Updated March 6, 2022 - 9:17 pm
The locale previously known as Sin City was transformed into Spin City and finally Win City for Alex Bowman.
The 28-year-old driver passed Hendrick Racing teammate Kyle Larson during a two-lap overtime sprint to the finish to prevail in Sunday’s NASCAR Pennzoil 400 at Las Vegas Motor Speedway, a race marked by spinouts and lead changes.
It was another big day for NASCAR’s new Next Gen car, but an even bigger one for Bowman after a 24th-place finish in the season-opening Daytona 500 and 25th at Auto Club Speedway in California in his previous start.
The Arizona native’s seventh career victory was decided by pit stop strategy after a late spin by Erik Jones collected Bubba Wallace and brought out the yellow flag with six laps to go. Las Vegas’ Kyle Busch was leading at the time after starting last in a backup car following a practice crash Saturday.
Bowman, Larson and Hendrick teammate William Byron, who finished fifth, opted for two fresh tires during the ensuing stop, while Busch took four — a decision the winner didn’t think would work.
“No, I was really surprised,” Bowman said about he and Larson driving away from third-place finisher Ross Chastain and Busch, who settled for fourth. “Obviously, a lot has changed with this (new) race car, but typically (changing only) two tires tighten you up a ton.
“I’m glad it worked out, but before the restart, I thought the 18 (Busch) would have won.”
Right call this time
Bowman, whose NASCAR career was nearly derailed by a serious crash at the LVMS Bullring in a midget car when he was a teenager, led three times for 16 laps. He powered past Larson, the defending Cup Series and Pennzoil 400 champion, as the two raced side by side after taking the white flag.
“I don’t know if there was something Kyle could have done any differently,” Bowman said in reference to Larson’s win in California the previous week, when he took control after blocking and colliding with teammate Chase Elliott.
“He was super tight on my door, side drafting me as hard as he could. He just ended up getting tight in three and four.”
Along with the near-tragic crash, Bowman thought LVMS might have owed him in another regard after the wrong strategy probably cost him a victory in the 2020 Pennzoil 400.

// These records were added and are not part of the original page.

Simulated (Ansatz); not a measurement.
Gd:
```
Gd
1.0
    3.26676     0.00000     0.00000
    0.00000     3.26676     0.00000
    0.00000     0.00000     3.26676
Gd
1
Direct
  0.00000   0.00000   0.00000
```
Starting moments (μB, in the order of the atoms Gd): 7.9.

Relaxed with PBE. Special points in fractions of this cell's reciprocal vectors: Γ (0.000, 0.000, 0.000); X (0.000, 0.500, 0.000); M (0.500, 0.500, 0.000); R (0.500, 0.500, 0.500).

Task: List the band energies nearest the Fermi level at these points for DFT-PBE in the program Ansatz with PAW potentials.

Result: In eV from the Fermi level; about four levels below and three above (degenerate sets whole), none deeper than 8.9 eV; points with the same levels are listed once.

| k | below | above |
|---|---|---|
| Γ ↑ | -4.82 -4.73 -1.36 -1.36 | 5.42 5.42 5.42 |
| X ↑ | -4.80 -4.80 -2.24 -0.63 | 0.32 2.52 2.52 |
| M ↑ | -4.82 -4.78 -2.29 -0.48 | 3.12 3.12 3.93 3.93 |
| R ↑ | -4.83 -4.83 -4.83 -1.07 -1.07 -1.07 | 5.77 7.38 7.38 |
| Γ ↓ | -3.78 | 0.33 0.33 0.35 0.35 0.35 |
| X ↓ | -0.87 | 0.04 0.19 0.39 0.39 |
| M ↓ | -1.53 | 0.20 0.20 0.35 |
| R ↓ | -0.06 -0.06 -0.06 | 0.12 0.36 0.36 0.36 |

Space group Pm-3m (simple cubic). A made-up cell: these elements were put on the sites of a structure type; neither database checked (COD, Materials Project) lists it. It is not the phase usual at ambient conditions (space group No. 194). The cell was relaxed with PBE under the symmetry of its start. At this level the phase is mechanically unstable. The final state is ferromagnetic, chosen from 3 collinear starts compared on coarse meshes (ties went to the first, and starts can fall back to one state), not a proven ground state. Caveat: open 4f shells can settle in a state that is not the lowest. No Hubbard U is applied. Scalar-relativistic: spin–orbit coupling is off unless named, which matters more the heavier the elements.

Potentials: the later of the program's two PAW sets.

“We were the fastest car at the end,” he said. “The caution came out with a couple (of laps) to go. We pitted. A bunch of people stayed out. We didn’t finish well at all.”
New car, few blues
At the end of the day — and at the beginning and in the middle of it — it was another encouraging performance by NASCAR’s new Next Gen car.
There were 12 caution periods for 60 laps — most for single-car spins — pointing to the difficulty of driving the car. But at the same time, Busch and others were able to charge from the back of the grid to the front, and positions were swapped from start to finish throughout the field in a race that produced 15 leaders.
Chastain, in his first season with relative NASCAR newcomer Trackhouse Racing, led the most laps with 83.
“That was one of the intentions going to a car like this, and it’s been refreshing to see,” said former NASCAR champion Jeff Gordon, vice chairman at Hendrick Motorsports. “We’ve seen great racing, we’ve seen cars coming from the back to the front and going front to the back. We’ve seen they can race hard, but the cars are definitely on the edge.”
That puts the outcome more in the drivers’ hands than the engineers of the new low downforce, high horsepower configuration, Gordon said. Whereas the 1.5-mile ovals tended to produce a lot of single-file racing, Sunday’s race offered plenty of action that a crowd estimated at 55,000 — the best LVMS turnout in several years — seemed to enjoy.
“When you see guys spinning out by themselves — we haven’t seen that in years,” Gordon said.